EMPLOYMENT & NON-COMPETE AGREEMENT
This Agreement is made as of October 11, 1995 between Infodata Systems Inc., a
Virginia corporation (the "Company"), and Xxxxxxx X. Xxxxxx ("Employee"). The
Company and Employee agree as follows:
1. Employment. The Company agrees to employ Employee and Employee accepts such
employment by the Company upon the terms and conditions set forth in this
Agreement, for the period beginning on the date of this Agreement and ending
upon termination pursuant to paragraph 4 (the "Employment Period").
2. Compensation. In consideration for the valuable services to be rendered by
Employee and for his agreement not to compete against the Company as described
in paragraph 5, the Company hereby agrees that during the two years of the
Employment Period, the Company will pay Employee a gross salary at the annual
rate of $125,000 per annum (the "Base Salary"). Employee's Base Salary may be
adjusted annually based on an annual performance salary review as determined in
the reasonable discretion of the Board of Directors of the Company (the
"Board"); provided, however, that Employee's Base Salary may not be adjusted to
an amount which is less than the initial base salary amount stated above.
Employee will also be eligible for participation in the Company's incentive
compensation program and Stock Option Plan. Employee will be appointed as a
corporate senior vice president of the Company and the president of the Merex
Division of the Company, as well as appointed to serve on the Company's
Management Committee, all for such time as may be determined in the reasonable
discretion of the Board.
3. Services. During the Employment Period, Employee agrees to devote his best
efforts and substantially all of his business time and attention to the business
affairs of the Company (except for reasonable vacation periods subject to the
reasonable approval of the Board or reasonable periods of illness or other
incapacity). During the Employment Period, Employee agrees to render such
services as the Board may from time to time direct. During the Employment
Period, Employee agrees that he will not, except with the prior written consent
of the Board or President of the Company, become engaged in or render services
for any business other than the business of the Company. The Board and the
President of the Company hereby agree that Employee may render services for the
businesses listed on Exhibit "A" hereto so long as Employee's services to such
other businesses does not unreasonably interfere, in the opinion of the Board or
the President of the Company, with Employee's performance of his duties to the
Company.
4. Termination. The Employment Period will continue from the date of this
Agreement for a period of twenty-four (24) months, unless extended by the mutual
agreement of the Company and Employee or unless terminated earlier by (a)

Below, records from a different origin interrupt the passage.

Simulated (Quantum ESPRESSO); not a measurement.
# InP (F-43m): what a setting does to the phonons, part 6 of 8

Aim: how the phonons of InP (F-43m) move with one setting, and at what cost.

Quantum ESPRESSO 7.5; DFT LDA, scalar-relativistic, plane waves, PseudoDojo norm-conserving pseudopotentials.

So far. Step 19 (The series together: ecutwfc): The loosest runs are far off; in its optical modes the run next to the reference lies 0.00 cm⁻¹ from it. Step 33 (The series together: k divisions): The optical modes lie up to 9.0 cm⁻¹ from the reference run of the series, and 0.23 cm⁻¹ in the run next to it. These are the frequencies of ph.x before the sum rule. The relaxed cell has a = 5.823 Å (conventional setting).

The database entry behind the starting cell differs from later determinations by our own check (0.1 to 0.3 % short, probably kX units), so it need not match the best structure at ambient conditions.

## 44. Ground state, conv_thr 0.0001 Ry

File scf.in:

Employee's death or permanent disability which renders the Employee unable to
perform his duties hereunder (as determined by the provider of the Company's
disabili-
ty insurance under the terms of the Company's disability insurance policy), (b)
by Employee's resignation upon prior written notice to the Company of sixty (6)
days or (c) the Board for Cause. For purpose of this paragraph 4, "Cause" shall
mean (i) the failure or refusal of Employee to follow the lawful directives of
the Board or its designee (except due to sickness, injury or disabilities), (ii)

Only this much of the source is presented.